Monday 16 April 2007

Get Creative

Ok people, here's your opportunity to share your writing with the rest of the world. Remember to say who you are.

1 comment:

Anonymous said...

Personal Study Plan Fraser Smart

"God, what did any of it matter, in the end? You lived; you died. You were as undistinguishable
from a distance as one of these blades of grass, and who was to say more important?"

Prentice says this on his way home, pulling into Queen street station in Glasgow, the January
before his father's tragic death.

This shows prentice being very philosophical, also demonstrating his maturing attitude.


"I lay in bed seething, thinking of all the smart things I shoud have said, untill I fell to a
troubled sleep. I woke early and left before anybody else was up, driving my hangover back
to Glasgow and shouting at caravans that got in my way, and that was the last meaningful,
full and frank exchange of views with my dad that I ever had."


This is Prentice, telling of his anger and regret of his last actual conversation he had with
his father. He dreadfully regrets not being able to tell his father that he is sorry and he loved
him. Such a tragic event does help Prentice to realise how juvenile he was being, and assists
him to continue his search for his Uncle Rory, on which he finds much more about other
awful deaths in his family. Link to theme of death and this helps Prentice to mature.


"The kitchen light was painfully bright when it went on. Mum brought me my dressing gown
and put a blanket over my shoulders and made me drink heavily sugared tea, and I
remembered thinking, Sugared tea; dad must have died again,"

Prentice, after the break in. His mother is still caring for him although he is much more
mature. He is being quite unfair on himself here not really showing feeling towards the death
of his father.

"I rang mum three or four times each day"

When Prentice travels back to Glasgow he still ensures his mother is alright. His maturity
giving him a sense of responsibility also.

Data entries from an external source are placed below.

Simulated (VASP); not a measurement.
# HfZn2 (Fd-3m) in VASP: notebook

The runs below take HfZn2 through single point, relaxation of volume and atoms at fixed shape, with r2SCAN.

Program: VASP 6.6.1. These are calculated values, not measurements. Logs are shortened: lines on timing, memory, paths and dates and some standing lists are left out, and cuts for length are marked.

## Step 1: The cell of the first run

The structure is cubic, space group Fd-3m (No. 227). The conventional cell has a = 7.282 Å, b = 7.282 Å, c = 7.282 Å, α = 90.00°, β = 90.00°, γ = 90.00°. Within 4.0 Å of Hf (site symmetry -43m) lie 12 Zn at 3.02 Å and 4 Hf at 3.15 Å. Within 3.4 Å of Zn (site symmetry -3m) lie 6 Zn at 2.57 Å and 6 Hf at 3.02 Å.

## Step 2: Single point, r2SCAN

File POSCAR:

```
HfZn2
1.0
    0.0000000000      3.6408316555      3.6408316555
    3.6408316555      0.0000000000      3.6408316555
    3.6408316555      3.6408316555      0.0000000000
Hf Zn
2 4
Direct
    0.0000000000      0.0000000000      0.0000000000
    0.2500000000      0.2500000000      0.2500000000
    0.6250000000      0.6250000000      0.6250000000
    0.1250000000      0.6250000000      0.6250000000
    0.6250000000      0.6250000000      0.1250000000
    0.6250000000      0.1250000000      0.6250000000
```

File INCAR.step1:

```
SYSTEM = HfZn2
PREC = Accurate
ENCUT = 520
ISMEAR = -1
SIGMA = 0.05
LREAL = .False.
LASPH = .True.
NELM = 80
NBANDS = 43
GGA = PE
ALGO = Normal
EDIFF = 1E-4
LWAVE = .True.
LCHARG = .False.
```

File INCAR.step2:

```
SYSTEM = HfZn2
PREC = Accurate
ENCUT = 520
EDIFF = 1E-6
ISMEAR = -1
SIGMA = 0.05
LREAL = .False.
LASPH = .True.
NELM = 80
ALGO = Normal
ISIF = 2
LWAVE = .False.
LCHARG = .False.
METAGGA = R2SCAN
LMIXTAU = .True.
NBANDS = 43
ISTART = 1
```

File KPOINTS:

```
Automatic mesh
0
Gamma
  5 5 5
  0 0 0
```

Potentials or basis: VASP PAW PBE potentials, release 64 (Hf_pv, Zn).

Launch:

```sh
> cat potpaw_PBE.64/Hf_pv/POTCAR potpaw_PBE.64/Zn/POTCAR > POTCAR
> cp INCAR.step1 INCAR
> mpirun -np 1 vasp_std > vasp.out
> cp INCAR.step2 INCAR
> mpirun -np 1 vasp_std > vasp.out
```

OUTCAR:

"It was all I could do to stand there, moving my mouth when people sang, and looking down
at my feet when people prayed, and not shout out some profanity, some blasphemy, or ,
even worse, the truth. I actually gathered the breath in my lungs at one point, hardly able
to bear the pressure of fury inside me any longer.I tensed my belly for the shout: killer!
fucking MURDERER!"

At the funeral of Fergus Urvill, who Prentice had discovered, killed his wife, Prentice's aunt
Fiona, when Prentice was eleven.


Just incase I can't print this out. I need it for tomorrow.